Alan Knutson, presenting S&P Global’s March forecast update, told the Leadership Division that global oil-price volatility is the primary near-term risk to North Dakota revenues and that recent price moves materially affect short‑term collections.
Knockson (sic) explained S&P’s base case uses Brent prices averaging about $75 per barrel in 2026, with a short-term upside scenario that raised near-term collections. He said S&P’s baseline update projects roughly $89 million more for the four major tax types in the current biennium versus the Legislature’s adopted forecast and a preliminary projection of about $500 million more for the next biennium under S&P’s baseline.
Knockson also presented an alternate scenario driven by a temporary price spike (Brent near $85 in March falling to $60 by July) that would add an estimated $242 million in oil-and-gas tax collections compared with the legislative forecast and raise the Strategic Investment Fund (SIF) balance by approximately $120 million to around $415 million. He cautioned that these results rest on volatile assumptions — especially the duration of shipping disruptions in the Strait of Hormuz — and that forecasts will be updated as new data arrive.
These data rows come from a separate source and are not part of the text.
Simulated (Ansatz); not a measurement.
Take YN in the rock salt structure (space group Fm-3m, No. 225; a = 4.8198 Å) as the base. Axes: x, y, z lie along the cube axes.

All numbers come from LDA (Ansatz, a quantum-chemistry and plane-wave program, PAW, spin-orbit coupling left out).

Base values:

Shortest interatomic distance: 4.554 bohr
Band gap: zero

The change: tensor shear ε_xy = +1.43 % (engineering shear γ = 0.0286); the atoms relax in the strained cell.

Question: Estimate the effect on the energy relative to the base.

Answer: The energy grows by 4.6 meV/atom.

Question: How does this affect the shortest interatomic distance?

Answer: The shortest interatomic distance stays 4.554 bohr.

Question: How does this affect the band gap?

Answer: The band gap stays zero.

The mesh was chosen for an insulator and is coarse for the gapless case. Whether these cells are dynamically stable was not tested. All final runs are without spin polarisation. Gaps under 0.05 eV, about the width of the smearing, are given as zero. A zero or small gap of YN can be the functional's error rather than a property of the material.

Members asked whether another forecast should be requested once markets stabilize. Knutson said the Office of Management and Budget and other vendors normally update forecasts periodically (April guidance, another in September, and the executive forecast in December) and that the committee could ask for additional runs if desired.
Next steps: S&P’s update will be used with OMB and other vendor updates as the committee and agencies refine budget guidance.